Robert Brown to Faraday   1 May 1846

British Museum | May 1st, 46

My Dear Sir

I hope this note, on Sir Stratford Canning's1 Manna2 though of small importance may reach you in time for this evening's lecture3.

It is certainly from structure, as you inferr'd from chemical evidence a Lichen, but that Linnean Genus is now considered as a Family subdivided into numerous Genera & to which of these it belongs I am unable to determine all the specimens that I have seen being without fruitification.

In general appearance & ramification it approaches to a South African species of Stereocaulon though certainly not identical & it may be not even a congener.

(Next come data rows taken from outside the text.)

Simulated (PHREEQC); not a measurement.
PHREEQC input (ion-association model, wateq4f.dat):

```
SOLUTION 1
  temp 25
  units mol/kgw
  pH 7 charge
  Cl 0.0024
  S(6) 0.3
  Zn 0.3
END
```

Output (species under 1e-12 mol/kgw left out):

Yours My Dear Sir | most truly | Robt Brown

Mich Faraday Esq | &c &c

Stratford Canning (1786-1880, DNB). British ambassador at Constantinople, 1842-1846.
See Exodus 16: 15. Also mounted in RI MS F1 I10 is a note, dated 9 March 1846, on manna, possibly in Canning's hand, which describes its origins and use.
At the end of the Friday Evening Discourse given by Robert Willis on 1 May 1846 "On the gradual development of the plan of a medieval church, considered historically", Faraday described the substance mentioned in this letter. It had come from a famine strickened area of Anatolia where it was used as food. See Lit.Gaz., 9 May 1846, p.428.